LKE/KDSL Research Seminar

2013/07/01

Christian Wirth and Oliver Ferschke will present their work at the LKE/KDSL Research Seminar.

On July 2, 2013, at 11:40am in S1|03 223, we are honored to hold the monthly LKE Research Seminar with two speakers, as follows:

Christian Wirth will present:

Preference-based Reinforcement Learning

Reinforcement learning is a generic machine learning approach for solving problems which can be modeled as sequence of states and actions. This approach is rarely applied in NLP domains, because it is not trivial to model those problems as a reinforcement learning problem. Aspects like the rewards or the Markov property have to be considered. Preference-based approaches are trying to get rid of some of those limitations by introducing pairwise preference relations as a replacement for the reward function. This is especially useful in domains where numeric rewards are dependent on a human evaluation, resulting in unreliable values. This talk will give a short overview of reinforcement learning in general, as well as some examples of its application in NLP, followed by an introduction to preference based approaches.

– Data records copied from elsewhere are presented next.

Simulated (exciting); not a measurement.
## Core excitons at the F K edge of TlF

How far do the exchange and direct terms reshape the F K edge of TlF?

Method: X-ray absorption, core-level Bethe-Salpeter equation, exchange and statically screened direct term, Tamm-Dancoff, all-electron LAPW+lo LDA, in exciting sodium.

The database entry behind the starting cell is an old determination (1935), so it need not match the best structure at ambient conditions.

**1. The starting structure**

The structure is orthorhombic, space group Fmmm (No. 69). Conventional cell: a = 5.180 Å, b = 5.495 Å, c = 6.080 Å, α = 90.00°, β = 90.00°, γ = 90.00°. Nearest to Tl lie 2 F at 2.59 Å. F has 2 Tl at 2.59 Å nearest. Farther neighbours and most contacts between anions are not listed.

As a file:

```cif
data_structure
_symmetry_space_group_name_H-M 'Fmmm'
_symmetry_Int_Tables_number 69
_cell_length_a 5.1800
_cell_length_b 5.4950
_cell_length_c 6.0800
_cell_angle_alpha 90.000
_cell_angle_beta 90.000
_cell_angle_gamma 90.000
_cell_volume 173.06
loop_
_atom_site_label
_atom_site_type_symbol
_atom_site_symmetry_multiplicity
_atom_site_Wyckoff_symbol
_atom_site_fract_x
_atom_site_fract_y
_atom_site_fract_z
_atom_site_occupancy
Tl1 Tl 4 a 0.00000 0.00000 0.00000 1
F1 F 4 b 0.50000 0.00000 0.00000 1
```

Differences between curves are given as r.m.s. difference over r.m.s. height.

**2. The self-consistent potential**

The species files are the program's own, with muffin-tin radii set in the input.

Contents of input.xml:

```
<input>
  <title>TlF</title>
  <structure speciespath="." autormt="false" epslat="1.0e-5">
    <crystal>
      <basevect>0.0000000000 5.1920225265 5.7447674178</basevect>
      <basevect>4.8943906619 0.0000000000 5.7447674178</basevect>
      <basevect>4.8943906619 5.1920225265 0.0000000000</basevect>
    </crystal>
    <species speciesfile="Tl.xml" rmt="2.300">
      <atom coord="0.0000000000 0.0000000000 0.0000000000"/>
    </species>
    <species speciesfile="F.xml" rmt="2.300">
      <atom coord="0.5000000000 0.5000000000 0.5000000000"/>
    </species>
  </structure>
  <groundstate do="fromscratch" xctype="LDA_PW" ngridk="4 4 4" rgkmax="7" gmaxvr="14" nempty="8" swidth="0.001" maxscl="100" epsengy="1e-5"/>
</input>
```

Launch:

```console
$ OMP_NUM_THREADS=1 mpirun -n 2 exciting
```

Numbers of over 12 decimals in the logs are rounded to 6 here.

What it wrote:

Oliver Ferschke will present:

The Impact of Topic Bias on Quality Flaw Prediction in Wikipedia

With the increasing amount of user generated reference texts in the web, automatic quality assessment has become a key challenge. However, only a small amount of annotated data is available for training quality assessment systems. Wikipedia contains a large amount of texts annotated with cleanup templates which identify quality flaws. We show that the distribution of these labels is topically biased, since they cannot be applied freely to any arbitrary article. We argue that it is necessary to consider the topical restrictions of each label in order to avoid a sampling bias that results in a skewed classifier and overly optimistic evaluation results. We factor out the topic bias by extracting reliable training instances from the revision history which have a topic distribution similar to the labeled articles. This approach better reflects the situation a classifier would face in a real-life application.